This one is quite amusing (well, as from my point of view anyhow) as that I've learned this really two weeks ago. However, with the many, multiple layers of concrete (probably placed there by my old buddy from University days, Frank), it finally hit me. And not in the most ordinary of ways.

Two weeks ago, I was working on [film name deleted - hey, I gotta keep some things confidential], and was setting up one light on one of the many shots that were taken that day. As usual, one of the grips followed with a few flags and a C-Stand, looked at me, and sarcastically made the remark "this is where the art begins now", and promptly shaped the light I set. We had a giggle, and then enjoyed eating multitudes of craft service as we watched shots being taken.

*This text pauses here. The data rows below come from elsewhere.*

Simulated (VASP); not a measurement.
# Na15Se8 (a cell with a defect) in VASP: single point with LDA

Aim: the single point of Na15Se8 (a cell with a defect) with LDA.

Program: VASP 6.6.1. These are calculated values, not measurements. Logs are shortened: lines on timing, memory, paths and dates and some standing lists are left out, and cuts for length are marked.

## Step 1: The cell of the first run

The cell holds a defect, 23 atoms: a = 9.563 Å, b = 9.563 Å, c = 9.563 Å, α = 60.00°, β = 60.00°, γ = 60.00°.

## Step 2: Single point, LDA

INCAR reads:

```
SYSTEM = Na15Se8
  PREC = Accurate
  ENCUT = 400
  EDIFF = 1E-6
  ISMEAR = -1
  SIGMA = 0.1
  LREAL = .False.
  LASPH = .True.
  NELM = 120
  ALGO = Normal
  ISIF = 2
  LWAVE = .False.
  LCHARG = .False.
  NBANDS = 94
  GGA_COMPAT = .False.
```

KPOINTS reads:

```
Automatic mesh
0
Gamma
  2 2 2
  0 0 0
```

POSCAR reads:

It really helped me recognize the full collaborative effort of all the artisans involved, at a much deeper level. But this wasn't anything new, rather just a deepening and broadening of the appreciation of the efforts of every job, no matter how simple it may be. What I didn't realize until just a few days ago, was when the crew (or a shorter version thereof) had to reshoot a few scenes because 2000 feet (about 20 minutes of footage) was ruined because of a scratch down the whole length of the film (hey, $275 in my pocket for the day after taxes). No, the film will never win an Oscar for Best Picture or the like, nor the Palm D'or, but commercial film keeps us film types fed and clothed. But I did realize just the amount of art in the performance, and that grips effort shaping light just may have been the most amount of art on the set.